About five years ago I remember looking at our financial picture and thinking “by 2021 we will be ‘over the hump’ and things will be easier”. That is because at that particular time we were paying 4 tuitions. One was in law school, one in college and two in private elementary/high schools. I couldn’t wait for that time to come thinking then I could really start focusing on saving more for retirement.
And here we are in 2021 and the financial obligations may be somewhat smaller....but we are definitely not “over the hump”. I think it is because, like many women we recently interviewed in our report, Wealthy Women and Market Volatility in 2020, parents don’t automatically stop providing financial assistance once children reach a specific age, it’s more event-driven.
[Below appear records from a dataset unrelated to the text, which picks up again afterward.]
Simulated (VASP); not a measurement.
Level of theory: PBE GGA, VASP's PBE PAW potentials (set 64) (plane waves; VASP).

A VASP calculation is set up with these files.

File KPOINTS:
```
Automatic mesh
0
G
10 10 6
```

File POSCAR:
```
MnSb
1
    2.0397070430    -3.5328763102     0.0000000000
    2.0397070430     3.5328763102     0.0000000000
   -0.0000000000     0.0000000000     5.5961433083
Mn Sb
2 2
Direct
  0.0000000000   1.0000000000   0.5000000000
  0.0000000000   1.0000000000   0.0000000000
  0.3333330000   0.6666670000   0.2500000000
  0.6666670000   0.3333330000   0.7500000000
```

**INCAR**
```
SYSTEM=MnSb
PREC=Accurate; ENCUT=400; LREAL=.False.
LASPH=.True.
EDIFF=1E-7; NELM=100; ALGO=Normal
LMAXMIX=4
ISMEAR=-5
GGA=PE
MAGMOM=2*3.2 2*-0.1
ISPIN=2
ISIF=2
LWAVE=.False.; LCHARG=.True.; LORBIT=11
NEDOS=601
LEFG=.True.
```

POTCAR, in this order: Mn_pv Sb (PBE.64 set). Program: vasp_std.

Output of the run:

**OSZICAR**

Most women believe that as children become older they have an obligation to become financially independent from their parents. In fact, on a 0-100 scale with "0" meaning "Disagree" and "100" meaning "Strongly Agree", women with children at home rated this concept at 77.29 and women with children no longer at home rated it at 84.64. That belief leads to the logical question "When Do You Determine Your Children Are Adults, and Should No Longer Rely on You Financially as Parents?". As you can see in the chart 59% of women believe that it is after the child has completed college/technical education. That opinion varies based upon age with younger women more likely to embrace that belief and older women slightly less likely to agree.
In my household we have supported our children through college as well as through post-graduate education. Of course, that doesn’t mean it was a gravy train. To the extent possible, they need to work to subsidize their education, but that generally adds up to basically their expenses...sometimes food but generally they didn’t make enough to cover rent and we paid their tuition.
While the tuition for all education is now covered for two of my four children, there are some additional expenses that I hadn’t thought about. So despite have two “grown” children my pocket is still being emptied. But there are many women who believe these contributions are also important. For example, 31% of women believe parents should assist with the purchase of the child’s “first home”. My son and his fiancée are in that process so we will attempt to provide maybe a small amount of assistance. Thirty-nine percent of women believe that parent’s should assist with the purchase of a “first automobile”. We did not really assist with this for our older children....we just gave them our old cars and let them drive them until they were no longer useful.